Category: Worry

  • Letting Go…

    I feel like each new year, I set a theme, or perhaps some goals and resolutions, but by February, it’s back to the mantra – new year, same me. Or as Taylor Swift might say, “It’s me. Hi. I’m the problem, it’s me.” The lone common thread in all of these past failed attempts is yours truly.

    But I’ve been thinking about a question I saw recently whilst scrolling social media: “What do you want to let go of in the new year” and this struck me as a much more productive way to think about closing out 2025 and welcoming 2026. I suppose for some folks this might be a bit of a mind-bender. But the resounding response to the question, direct from my subconscious was stress.

    Stress and worry. The antithesis of silver and gold. Or leather and lace for that matter. But the point is the same. These evil twins have haunted me for the better part of my life to the point where I’m not entirely sure what a stress-free, worry-free existence would look like.

    The problem stems from triggers. There are so many of them. Whether its stress or worry, they can all at various times utterly debilitate me.

    So, there seems some wisdom in thinking about the opposite of those triggers. This led me to try and recall the most peaceful day I can remember.

    And I remember it well.

    I was a sophomore at Dartmouth. We were pressing toward the end of Spring term and finals had just wrapped up. Class had not yet begun, and Sophomore Summer was on deck (this is where the rest of the campus goes away except for the sophomore class who take a couple of classes and generally enjoy the New England summer from the comfort of alma mater). So, after a jaunt to church in Woodstock, VT, I made my way back to campus and stopped off near the Quechee, VT dam. I meandered away from the little shops along the town’s main drag and found a perfectly-manicured, expansive, green lawn near the river.

    And I did something I seldom do. I laid down. Right in the middle of the park. The sun warmed my face. A late spring breeze rustled my hair and I remember thinking to myself, in that moment, all was right with the world. And it was. I was a young man. No money. No debt. No expectations. Just a full belly after church and the promise of an entire summer ahead.

    I’ve often thought about this day as being one of the ‘good ole days.’ A better time than the present. In most respects that day fit the bill. But I didn’t recognize it like this at the time.

    The four, halcyon years of college were some of the best I had. And yet, even in the midst of them all, I had yearnings for a future time. For better things and better times.

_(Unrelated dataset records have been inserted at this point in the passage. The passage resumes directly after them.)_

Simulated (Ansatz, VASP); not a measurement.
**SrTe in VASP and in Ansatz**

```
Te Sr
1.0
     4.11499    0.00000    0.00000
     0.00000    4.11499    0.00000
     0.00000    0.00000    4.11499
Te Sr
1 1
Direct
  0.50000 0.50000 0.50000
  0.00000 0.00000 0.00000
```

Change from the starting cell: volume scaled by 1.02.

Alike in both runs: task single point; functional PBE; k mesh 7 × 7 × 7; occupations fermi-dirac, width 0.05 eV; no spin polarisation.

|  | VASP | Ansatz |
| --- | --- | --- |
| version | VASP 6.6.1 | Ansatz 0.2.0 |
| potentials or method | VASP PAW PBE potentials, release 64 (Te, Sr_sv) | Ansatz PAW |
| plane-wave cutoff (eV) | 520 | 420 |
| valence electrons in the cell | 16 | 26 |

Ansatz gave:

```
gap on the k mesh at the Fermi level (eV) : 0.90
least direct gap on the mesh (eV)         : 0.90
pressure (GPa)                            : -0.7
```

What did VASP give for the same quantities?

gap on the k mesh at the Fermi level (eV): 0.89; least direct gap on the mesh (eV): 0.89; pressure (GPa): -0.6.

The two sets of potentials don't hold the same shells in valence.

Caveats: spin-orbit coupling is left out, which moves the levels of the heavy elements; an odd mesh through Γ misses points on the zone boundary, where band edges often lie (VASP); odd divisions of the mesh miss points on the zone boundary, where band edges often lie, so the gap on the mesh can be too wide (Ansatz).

    The lesson I take from this and the social media question posed is simply that the good ole days are really now. Not some distant future point that may or may not come. Not some future when all of the hard work pays off, and the debt is gone and life is where we think we want it to be. It’s really, just, today.

    I think the rub is to recognize each day for what it is. To free the mind from worry. And memento mori. No future interests are guaranteed.

    So, I’m not sure how, but my goal among others is to let go of those evil twins, stress and worry. They haven’t been terribly helpful anyway.

  • Thoughts from Colorado

    It’s a drop past 10:30 AM here in Colorado. I really do like this state. For all of the shenanigans going on in the Country and the World, the Rocky Mountains look on at the folly of man with muted bemusement.

    And that’s as it should be. We humans have much foolishness to commend to them on our own behalf. And yet, in this place, the day carries on, unimpeded by the ebbs and flows of time.

    Today on my walk, the Prairie Dogs heralded my arrival and departure. They’re certainly plumping up for the throes of winter still to come.

    Today also brought on a new group of buddies on my walk. A flock of Canadian Geese stopped by as they headed south for the winter. They sat placidly on the cold artificial pond here in the neighborhood. A gaggle of nonplussed creatures if ever there were.

    Even Kitty sits by the window taking in the faint sunlight of a cloudy, early-winter’s day.

    From the animals, we see life is so simple. Yet, we humans have a knack for making things complicated.

    We fret and beat ourselves up over all three phases of time: We worry about our pasts and lost opportunities that we can do nothing to affect; we worry about our present and the extent to which what we do today will impact our tomorrow; and we worry about tomorrow and what fresh hell it might bring. And for what? Whither our worries?

    I can’t in good conscience say that worrying about anything has ever made life easier.

    But I think that even on this score we are overly harsh with ourselves. It’s true that worry is superfluous. But worry means that we care. Somewhere, deep in the heart, we worry because we do care about outcomes. We care for our present and future, those we love, and even about our actions in those moments of time that have already passed.

    And the reality is, I’d much rather worry and care than feel nothing at all.